Yoga teaches us to be flexible. It works deeply into the muscles, stretching and elongating, releasing tensions and introducing new ways of opening and moving the body. Making space where there was none, shining light in the dark.
The point of this is not simply so that we can learn to touch our toes or sit in the lotus position, but so that we can be flexible in our mind. In our approach to life. My teacher always told me that ‘The way that we show up on the mat is how we show up off the mat’ – that fear that holds you back from trying those balancing poses is the same fear that holds you back in your career or personal life. That drive that sees you pushing yourself in every pose is the same drive that pushes you to over-commit, over-schedule and over-achieve off the mat. That resistance that holds you back from fully nailing a pose, from pushing through the procrastination to get on the mat or to try something new is the same resistance that keeps you stuck in your life choices. Fear is fear, Drive is drive and Resistance is resistance wherever it shows up and play out in your life.
“Everything is everything”
– Lauren Hill.
Therefore if everything comes back to the same starting point then what we do on the mat impacts how we feel off the mat. That’s the reason it feels so good and keeps you coming back for more. Opening up the body into shapes that we wouldn’t usually feels so luxurious after days or weeks stuck in our habitual movement patterns. Moving the spine, working the large muscle groups in the legs, torso, arms wakes up the small muscle groups around the face, within the hips, shoulders, and feet. It opens up possibilities that we had been unaware of in our planes of movement and allows energy to flow in a new way. Sparking the same flow of energy in our perspective.
Maybe it’s sitting in stillness that is hard for you, chair pose or inversions, whatever it is we will all have something that we resist, dread even (hello pigeon pose) that once we’ve done it we feel a flood of relief, achievement and sometimes euphoria. For me it’s headstands. I still need assistance, I don’t practice enough alone and spend so much time talking myself out of it, but when I do get there it feels amazing to have pushed myself and turned my world upside down. Doing this one (or many) small things on the mat lead to approaching things differently off the mat. The mental stillness or clarity after a class significantly impacts how I manage my time and my focus of attention, the physical strength I feel after a fiery flow leads me to feel emotionally stronger and the satisfaction gained from momentarily getting into a pose I previously thought was unavailable is so freeing it opens me up to think – ‘what else can I do?’.
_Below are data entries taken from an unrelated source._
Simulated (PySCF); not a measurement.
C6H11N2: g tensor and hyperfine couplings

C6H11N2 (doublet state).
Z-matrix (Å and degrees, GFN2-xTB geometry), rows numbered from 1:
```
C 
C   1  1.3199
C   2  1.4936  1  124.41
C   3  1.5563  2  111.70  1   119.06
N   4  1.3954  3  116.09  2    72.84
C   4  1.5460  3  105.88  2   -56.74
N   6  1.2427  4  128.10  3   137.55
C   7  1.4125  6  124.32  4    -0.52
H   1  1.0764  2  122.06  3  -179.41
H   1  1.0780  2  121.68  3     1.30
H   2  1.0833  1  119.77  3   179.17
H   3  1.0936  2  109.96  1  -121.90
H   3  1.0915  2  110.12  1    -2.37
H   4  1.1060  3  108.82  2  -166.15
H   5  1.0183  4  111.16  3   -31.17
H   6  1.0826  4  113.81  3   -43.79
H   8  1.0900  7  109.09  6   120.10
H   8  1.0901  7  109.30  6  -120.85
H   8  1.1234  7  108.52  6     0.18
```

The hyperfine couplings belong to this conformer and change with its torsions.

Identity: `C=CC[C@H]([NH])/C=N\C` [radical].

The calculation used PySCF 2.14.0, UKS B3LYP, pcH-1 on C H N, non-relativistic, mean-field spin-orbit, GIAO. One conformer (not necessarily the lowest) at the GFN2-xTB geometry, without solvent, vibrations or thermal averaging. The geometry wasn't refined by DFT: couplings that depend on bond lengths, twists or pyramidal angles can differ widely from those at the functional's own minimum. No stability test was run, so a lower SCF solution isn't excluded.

Today needs some flexibility. It is three years since I lost my Dad. It is a day that needs space, memories need remembering, emotions need feeling. It is a day to be marked. My usual routine of a yoga class and supermarket shop is off limits and instead a puncture has appeared in my car tyre. This has meant a 2 mile walk home from the garage and a flexible approach to lunch with my Mum. This might have been a source of stress in the past, letting someone down, not getting the time I need to stay ahead, not having the house running as usual.
Instead today I accepted the day that I had been handed, different to the day I thought I wanted and took a deep breath. I set off on the walk home, with no headphones or company for distraction and found the space I craved. The cold biting and refreshing and by the end the blood pumping and endorphins singing. My trainers are a little less pristine and my mum has had to wait longer than I would like but everything is as it is. Why make it harder for myself by piling on the emotions and suffering to an already potentially painful day? So, channeling all I’ve learnt from yoga I plan to approach today (and hopefully the rest of the week) with flexibility.